In the last two weeks, scouts with decades of experience in player evaluation have been sent packing by their respective teams. How is this so, you might ask? Don’t you want seasoned people helping you pick the players for your team?
I admit it’s hard to understand. Let me try to make sense of it.
- There was a time when old coaches in the fourth quarter of their respective careers became NFL scouts for a number of reasons: they primarily scouted regions where they’d worked; NFL teams had healthy pension programs; and it gave them a chance to get away from the weekly grind of trying to win on Saturday. In many cases, these scouts weren’t career-minded. They were looking to wind down their careers but weren’t on a GM path. A big percentage of younger people who came into the industry had connections to owners and others in the business; there has always been a lot of nepotism in the NFL. However, there was not a substantial number of young up-and-comers because teams were mostly hiring scouts based on their experience.
- During this time, team ownership was dominated by the Maras, Rooneys, Wilsons and others who saw teams (at least partially) as part of a city’s profile and heritage rather than as an investment. Obviously, given the financial strength of the league and its teams, this attracted a new class of owners who were attracted to the game, but also were attracted to what teams would add to their respective portfolios. Think Dallas’ Jerry Jones when he first entered the league, or more recently, David Tepper in Carolina. As those new owners have gained power, they are less constrained by the traditions of the game. They have been willing to expand the size of scouting departments — in the last 30 years, most teams have gone from 5-10 scouts/advisors to an average of 20 — and, slowly, improve pay. At the same time, however, most are dumping pensions and other long-term investments in scouts. This has led to a tendency to make shorter-term commitments to scouts and evaluators.
- These new owners are also open to new ways of doing things, and have themselves often used technology and analytics-driven methods to accomplish business success. They are therefore prone to wanting to apply those ideas to football. Sometimes this translates, sometimes it doesn’t. However, it lends itself to the idea that intelligence can be gathered without the human element. This is exacerbated by the distinctly “human” aspect of scouting. Football evaluation has never been solely about what happens between the lines; injuries, personalities, the money involved in the game and other factors greatly impact a player’s NFL success. New-guard owners are also more prone to looking at their teams as a form of entertainment more so than a sport. A sport imparts values and a culture, whereas forms of entertainment are eminently disposable and agnostic.

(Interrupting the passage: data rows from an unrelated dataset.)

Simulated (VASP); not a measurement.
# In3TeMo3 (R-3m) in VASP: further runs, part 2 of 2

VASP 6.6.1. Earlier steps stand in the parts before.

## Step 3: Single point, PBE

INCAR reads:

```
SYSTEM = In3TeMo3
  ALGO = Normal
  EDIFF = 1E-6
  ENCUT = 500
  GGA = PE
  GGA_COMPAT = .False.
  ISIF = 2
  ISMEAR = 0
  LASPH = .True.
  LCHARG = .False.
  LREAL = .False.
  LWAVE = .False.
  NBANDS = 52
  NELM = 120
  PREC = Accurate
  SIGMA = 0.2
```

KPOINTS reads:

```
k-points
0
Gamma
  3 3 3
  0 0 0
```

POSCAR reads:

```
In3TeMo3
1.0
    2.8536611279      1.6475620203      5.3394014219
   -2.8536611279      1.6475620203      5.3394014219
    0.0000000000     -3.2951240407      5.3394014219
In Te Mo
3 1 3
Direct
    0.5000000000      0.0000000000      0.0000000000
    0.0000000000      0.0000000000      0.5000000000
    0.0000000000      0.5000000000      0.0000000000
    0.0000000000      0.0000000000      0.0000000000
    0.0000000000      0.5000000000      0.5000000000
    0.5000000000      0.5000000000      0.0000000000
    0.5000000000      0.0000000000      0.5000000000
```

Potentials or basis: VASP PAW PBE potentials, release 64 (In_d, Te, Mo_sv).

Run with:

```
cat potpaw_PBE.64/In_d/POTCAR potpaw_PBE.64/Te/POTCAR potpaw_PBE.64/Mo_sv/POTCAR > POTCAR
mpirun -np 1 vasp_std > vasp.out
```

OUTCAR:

- While all of this was happening, fantasy football was taking off across the sports landscape, giving rank-and-file fans a taste of team-building. Simultaneously, colleges were rolling out sport management programs to capitalize on this, promising undergrads a chance to live their dreams of working in pro sports. This led to a swell of candidates looking to break into the industry. Anyone on Twitter can sift through and find hundreds, if not thousands, of aspiring scouts and evaluators. Just check their bios.
Bottom line, you have a business model where success is hard to measure, with people at the top of the pyramid lacking experience in hiring, and thousands of young professionals — many of them very talented — aiming to get in. Simultaneously, owners and executives are under relentless pressure from the media and social media on how to do things. It makes for a difficult path to getting hired. Good luck.